This is a short review on Lozano-Hemmer’s and Brian Massumi’s (in collaboration with Isabella Rossellini) work in progress “Levels of Nothingness” shown at the Guggenheim New York:

The Guggenheim’s Works in Progress series issuing its 25th anniversary this year, invited Lozano-Hemmer to present one of his works in progress. Levels of Nothingness is a synaesthetic performance of written, oral and visual dimensions. In collaboration with the actress Isabella Rossellini and the philosopher Brian Massumi Lozano-Hemmer and his team developed a voice-tracking system that responds to words in the form of lighting events. Attempting to create a relational model between the dimensions of thought in motion and audio-visual experiences the performance consisted of a 30 minute reading of philosophical quotes revolving around colour and perception clustered in conceptual blocks such as “emergence,” “singularity,” “body” or “transition.” Massumi’s philosophical influence in his work on colour and perception has been complemented by Rossellini’s beautiful voice and the “light dance” of more than 50 rock-and-roll concert lights.

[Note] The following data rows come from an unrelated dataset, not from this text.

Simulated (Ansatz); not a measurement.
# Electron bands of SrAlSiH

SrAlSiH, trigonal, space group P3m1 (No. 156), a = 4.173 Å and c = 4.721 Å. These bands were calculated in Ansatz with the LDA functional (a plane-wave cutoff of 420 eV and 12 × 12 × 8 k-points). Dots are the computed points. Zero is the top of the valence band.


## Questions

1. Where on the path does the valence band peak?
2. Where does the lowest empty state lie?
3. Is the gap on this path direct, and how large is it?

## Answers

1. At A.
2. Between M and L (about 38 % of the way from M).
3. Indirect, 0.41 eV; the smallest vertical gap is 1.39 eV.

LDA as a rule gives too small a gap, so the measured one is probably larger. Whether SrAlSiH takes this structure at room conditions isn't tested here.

The sensation that such an event generates is difficult to circumscribe in a classical manner such as light performance or interactive performance. What actually happened was a relational field of perception throughout the entire room. The perception of the visitor became amodal in its mode. In other words, one was immersed in light, a screen to read the quote that was aurally transmitted by Rossellini’s voice and enclosed in a slightly hazy room with the background noise of the lights moving and other bodies trying to capture the light at the ceiling. The human perception became amodal while the machine perception had its full attention focused on the voice and flow of words in their sonorities. The performance system for interaction became the perceiving entity as we (traditionally) expect the human sensory-motor system to work whereas the human perception was forced to reveal the amodality that perception is based on - synaesthesia as the point of entry for any perception to become noticeable and not as a strange abnormality of some particular individuals. Those who know the work of Massumi will realize that “Levels of Nothingness” might be one of the first attempts to make the synaesthetic amodality of perception apparent in a conscious and not only a pure experience. The collective modes of the event taking form cross many fields of expertise and experience that might be best described by the notion of mutual intensity for “a perception to come” - an intensive field of percepts offering themselves for experience to merge into presence without ever becoming immobile. On might regard the experiences generated in the event as an extensive continuum of collective intensive practices that has been extended for the first time to allow a wider audience to become part of the event. Thanks!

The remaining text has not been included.